From time to time I think back on our days at dear old Fairview. In doing so, I sometimes think about our Principal/Assistant Principal (the man who ran things), Norman Feuer. When I think about him, though, there is something that really bothers me. To understand what troubles me, cast your (color, not black and white) memory back to FHS and envision Mr. Feuer coming down the gothic hallway there at “Third & Main.” I always picture him wearing red pants. Indeed, he had a pair of red gabardine pants that he wore at least twice a week.

Now if Mr. Feuer were here defending himself, he might claim that those were burgundy slacks. But no, while Bob Dylan may have “started out on burgundy and soon hit the harder stuff,” Norman Feuer’s pants were red. That being the case, there are three basic questions I simply can’t reconcile in my mind.

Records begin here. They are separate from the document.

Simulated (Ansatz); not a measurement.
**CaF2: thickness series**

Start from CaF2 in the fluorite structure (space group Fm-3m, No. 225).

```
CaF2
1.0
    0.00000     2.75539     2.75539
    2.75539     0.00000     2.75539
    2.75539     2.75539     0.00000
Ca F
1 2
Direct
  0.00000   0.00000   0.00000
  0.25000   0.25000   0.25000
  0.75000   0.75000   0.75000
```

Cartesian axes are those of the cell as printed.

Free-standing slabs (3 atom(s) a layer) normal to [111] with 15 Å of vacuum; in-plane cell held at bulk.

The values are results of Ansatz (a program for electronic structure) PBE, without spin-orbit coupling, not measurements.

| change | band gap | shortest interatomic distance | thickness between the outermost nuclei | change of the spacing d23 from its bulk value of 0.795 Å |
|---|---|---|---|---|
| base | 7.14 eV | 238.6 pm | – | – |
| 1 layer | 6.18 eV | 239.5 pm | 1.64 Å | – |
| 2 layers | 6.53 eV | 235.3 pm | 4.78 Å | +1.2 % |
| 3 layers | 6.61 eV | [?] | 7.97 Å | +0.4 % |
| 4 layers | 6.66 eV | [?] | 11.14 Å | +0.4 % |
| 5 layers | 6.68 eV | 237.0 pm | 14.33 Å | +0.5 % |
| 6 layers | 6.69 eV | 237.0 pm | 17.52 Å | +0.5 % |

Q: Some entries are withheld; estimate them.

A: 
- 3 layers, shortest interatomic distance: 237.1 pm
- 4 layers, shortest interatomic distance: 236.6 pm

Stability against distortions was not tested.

First is where did he go to buy those pants and why did he go there? Now, one couldn’t buy those red devils at the Met or Rikes, or Dunhills. You couldn’t even find those at Robert Hall’s. To get them, he would have had to travel west – ON THIRD STREET. I just can’t imagine Mrs. Feuer saying, “Norm, dear, you need some new slacks.” And he replies, “OK, Dumpling, let’s go over to West Third.” In spite of the fact that I can’t see that happening, the evidence clearly demonstrate that it (or something very much like it) did happen. It had to.

The second point that I’m unable to reconcile is: once they arrived at the haberdashery shop on West Third, why did he buy the red pair? Again, Mrs. Feuer would have said something like, “Oh, look, Norm, here’s a nice pair of red gabardine slacks, please try them on.” And he would have replied, “Oh, yes, Dumpling, they are nice.” Again, this makes no sense to me, but in the law there is a Latin phrase, res ipsa loquitor (the thing speaks for itself). In this case, that phrase applies.

Finally, the last point I can’t understand is: once he bought those god-awful pants, why did he wear them at least twice a week? We all make clothing faux pas. That is to say, we thought an item looked good in the store and bought it. Once we got it home, however, we had the good sense to know that it was a terrible choice and bury it deep in our closets, never to be taken out except when we’re off to the Good Will. Not so with Mr. Feuer. He wore them, and wore them.

So, submitted for your approval, one Norman Feuer and a pair of red slacks. How he got actually got them is know only to those who frequent the Twilight Zone of FHS memories. But my memories of FHS are troubled. I see those red pants and I want to paint them black, but I can’t. The red scare endures.